Today is my stop on the UKYAX MG Tour and I am here to introduce you to the lovely Emma Trevayne, who has written a great post on her favourite places to write!
First though, here’s some information on her book!
About the Book
Grave robbing is a messy business. A bad business.
And for Thomas Marsden, on what was an unremarkable spring night in London, it becomes a very spooky business. For lying in an unmarked grave and half covered with dirt is a boy the spitting image of Thomas himself.
This is only the first clue that something very strange is happening. Others follow, but it is a fortune teller’s frightened screams that lead Thomas into a strange world of spiritualists, death and faery folk.
Faery folk with whom Thomas’s life is bizarrely linked. Faery folk who need his help.
Desperate to unearth the truth about himself and where he comes from, Thomas is about to discover magic, and ritual, and that sometimes, just sometimes, the things that make a boy ordinary are what make him extraordinary.
Faye asked me to come up with my favorite places to write, and here we are! Thanks for having me as part of the UKYACX tour, Faye!
5. My desk.
I guess if this was going in order of most frequent, rather than preference, my desk would be in the top spot. It’s where I write most of the time, it’s where my desktop computer is (most of the time, and more on that later) and well, it’s my desk. It’s where I work. As desks go, it’s a pretty good one. It’s crammed with office supplies and research books and my laser printer, which is an essential tool for a writer. I used to have an ordinary inkjet, but surrendered to a laser printer the day it took me three hours to print a manuscript I needed to edit. But I digress. My desk is fine, it’s next to a window that looks out on some trees, and I have a comfy chair. The computer itself is whizz-bang fast, with a huge monitor that lets me see lots of a chapter at once. All that said, there are better places to write…
4. Coffee shops.
I have to be in the mood for this, but sometimes coffee shops are the perfect place to work. Sometimes I want solitude, and so I stay home and work at the above desk, but occasionally I need to be surrounded by the buzz of people. There are times when having to actively shut out the bustle going on around me improves my focus far more than if I were at home, or somewhere else nice and quiet. Plus, coffee shops have coffee. And more importantly, cake.
3. The couch.
My laptop isn’t as fast as my desktop, and in all honesty I only just got it fixed after it sat broken on a shelf for a year. It’s lovely to have it back, though, because it means that on days when I really need to curl up and be very comfortable while I’m writing, I can work from the couch. Working while curled up is sort of a double-edged sword: it’s cozy and relaxing, but sometimes it’s too relaxing, and I find myself sinking into the cushions and daydreaming instead of properly working. On the other hand, when writing is tough, being hugged by the couch can be exactly what I need. While my laptop was broken and I was writing a very challenging book, I actually moved my desktop to the couch. It was extremely unsteady and inconvenient, but it helped when I needed it to.

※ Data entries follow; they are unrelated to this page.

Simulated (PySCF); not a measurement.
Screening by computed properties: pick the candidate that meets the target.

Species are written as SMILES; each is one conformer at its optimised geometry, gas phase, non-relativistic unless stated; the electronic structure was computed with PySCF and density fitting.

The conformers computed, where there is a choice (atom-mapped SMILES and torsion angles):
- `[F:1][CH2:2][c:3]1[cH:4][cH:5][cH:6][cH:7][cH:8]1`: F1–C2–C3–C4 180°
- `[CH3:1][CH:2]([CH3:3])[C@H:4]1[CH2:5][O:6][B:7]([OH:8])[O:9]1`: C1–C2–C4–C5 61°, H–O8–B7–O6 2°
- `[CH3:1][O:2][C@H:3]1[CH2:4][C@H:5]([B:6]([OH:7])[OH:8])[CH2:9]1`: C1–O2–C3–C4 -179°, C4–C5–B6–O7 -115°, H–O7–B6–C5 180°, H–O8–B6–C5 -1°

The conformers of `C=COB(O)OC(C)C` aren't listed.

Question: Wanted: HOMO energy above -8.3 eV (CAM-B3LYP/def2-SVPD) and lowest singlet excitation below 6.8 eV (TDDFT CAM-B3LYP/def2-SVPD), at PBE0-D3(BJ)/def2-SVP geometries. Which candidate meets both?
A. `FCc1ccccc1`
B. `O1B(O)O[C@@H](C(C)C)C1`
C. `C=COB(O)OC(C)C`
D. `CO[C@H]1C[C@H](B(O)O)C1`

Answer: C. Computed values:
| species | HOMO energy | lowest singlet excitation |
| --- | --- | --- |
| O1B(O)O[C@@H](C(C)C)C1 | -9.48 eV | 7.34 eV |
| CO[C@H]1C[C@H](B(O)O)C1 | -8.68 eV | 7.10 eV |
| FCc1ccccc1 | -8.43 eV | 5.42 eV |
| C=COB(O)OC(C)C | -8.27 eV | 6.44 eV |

4. The Royal Festival Hall.
There’s a member’s space at the top of the Royal Festival Hall, an arts center that sits on the bank of the Thames in London. I’ll occasionally join other writer-friends there (usually author Tom Pollock) and we’ll sit and work in companionable silence. This, I’ve found, is only productive with a certain kind of writer-friend. It has to be someone who also wants to sit and write in companionable silence, not someone who wants to chat for three hours and craft the odd sentence here and there. Of course, I love getting together with other authors and talking forever, but for a work session, there has to be work. One of the great advantages to this is that while there shouldn’t be constant conversation, there’s a friend right there to help you when you get stuck. This has saved me on more than one occasion. (On more than a hundred occasions, probably.)
5. My kitchen floor.
Hear me out. I know this is weird. My best friend teases me about this, but yes, the kitchen floor. I developed this habit at least three houses ago, so it’s not the specific floor of the kitchen where I made coffee this morning. Any kitchen floor will do. I wrote almost all of Flights and Chimes and Mysterious Times in the kitchen, and a huge chunk of The Accidental Afterlife of Thomas Marsden. Several Cabinet of Curiosities stories came to fruition there, and a few of the more challenging chapters of my next MG, The House of Months and Years. I don’t know why this is so effective for me, but my best guess is that of all the rooms in my house, the kitchen is, in its own way, the least distracting. Yes, I keep thinking I need to get up and make a snack, but there isn’t a television that’s probably showing a tennis match like there is in my living room/usual office, and there isn’t an impossibly comfortable bed like there is in my bedroom. From the kitchen floor, all I can see is cupboards that probably need cleaning, which is definitely not as enticing as writing. In the interests of later being able to walk I do put a few cushions down, but that’s about it. In that brightly-lit and slightly uncomfortable position, I can do some of my best work. I will still grant that it’s weird, though.